Do a simple experiment and change something about your morning routine.

The route you take when you walk or drive to work, the train carriage you always go to, the seat you sit in every morning (unless that stranger has arrogantly sat in YOUR seat before hand without your consent and forcing you to sit somewhere else anyway.)

Notice how resistant it feels. How much we want to ping back into place and do what feels natural because its what we’ve always done (or at least how it feels we have always done.)

But it was never a default place. We created it to make life easier, comfortable, convenient, and such like. That’s the only natural thing about it.

I started doing this experiment several months ago when I was commuting into the city by train. However several weeks in, on one particular Friday morning, I released I was creating the same patterns, just at another carriage.

What had started as ‘mixing it up’ had turned into just standing at what initially was a different place, but now was becoming where I’ve stood for the last few days.

I was lucky to catch the familiarity habit evolving and moved a few carriages down to keep the experiment going.

It’s also often hard to change what we are doing because our current patterns make so much sense.

They are usually logical.

The route to work is the shortest, the carriage we get on is nearer the exit gates, the coffee shop we go to serves the best coffee (we think anyway….. but how do we really know?)

We often don’t change because we see what we are doing as the best option. And we might be right. Change does not always mean better. Where we are is not always wrong.

For me the idea was not to expect better initially, but instead to explore and be looking for new paths that may lead somewhere new.

Do what we are always doing, usually gets us what we are currently getting.

We want change, but yet stay in the same circles, doing the same jobs, meeting the same people, socialising with the same friends, going to the same gym and at the same time etc.

We wonder why we don’t seem to ‘just bump into that stranger’ that happens to other people, the one that ‘recognises our greatness and offers us a position in their company that fast tracks us to the career of our dreams’.

Serendipity never happens to us. We never meet the love of our life on the train or at the convenience store.

But maybe that’s because we sit on the same carriage and go to the same store.

Lucky people are usually those who put them selves in positions that stand more of a chance of lady luck shining on them.

People who win competitions usually do lots of competitions!

How many times do we take a wrong turning only to pop out somewhere familiar, or where we want to be and say ‘oh, I didn’t realise this was here, that’s actually quicker!’.

This is what happened to me during this time. I took a different route to work every morning and discovered lots of different walkways that offered lots of different stimuli that I would have missed following the same route despite most routes taking longer than my normal walk in.

However, I also discovered the way I had walked for the last year was not the quickest. And not only did I discover a quicker route, the new way was also sheltered from the rain.

Now on rainy days I can walk in the dry or on the dry days I can take the longer route and enjoy the sunshine before the incarceration of the working day begins!

And I think that’s something to reflect on – that  change offers the possibility of discovery and that in turn gives us choices.
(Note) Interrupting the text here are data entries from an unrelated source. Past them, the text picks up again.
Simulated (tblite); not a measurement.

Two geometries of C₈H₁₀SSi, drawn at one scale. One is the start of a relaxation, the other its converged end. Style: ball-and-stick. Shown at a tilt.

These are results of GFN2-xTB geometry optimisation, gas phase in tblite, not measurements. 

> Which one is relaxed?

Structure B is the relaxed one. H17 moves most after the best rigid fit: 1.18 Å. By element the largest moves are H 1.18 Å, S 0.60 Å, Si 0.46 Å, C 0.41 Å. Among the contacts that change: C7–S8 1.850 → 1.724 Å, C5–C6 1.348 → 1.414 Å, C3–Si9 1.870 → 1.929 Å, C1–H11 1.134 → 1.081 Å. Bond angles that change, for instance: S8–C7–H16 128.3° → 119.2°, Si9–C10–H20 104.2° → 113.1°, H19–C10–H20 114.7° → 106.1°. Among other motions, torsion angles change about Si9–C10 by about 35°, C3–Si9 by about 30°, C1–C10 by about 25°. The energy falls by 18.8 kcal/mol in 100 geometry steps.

Obviously simply changing habits doesn’t ensure happy ever after or even getting what we want. Sometimes trying new things doesn’t work out.

The idea of doing this experiment is simply to show how programmed we are and to create a conscious awareness of where and how we are perhaps getting stuck now and in the future. It also offers us an opportunity to explore, to develop and to expand our experiences of people and places and all that they encapsulate.

Not only will we expand and develop our experiences, we will expand and develop ourselves.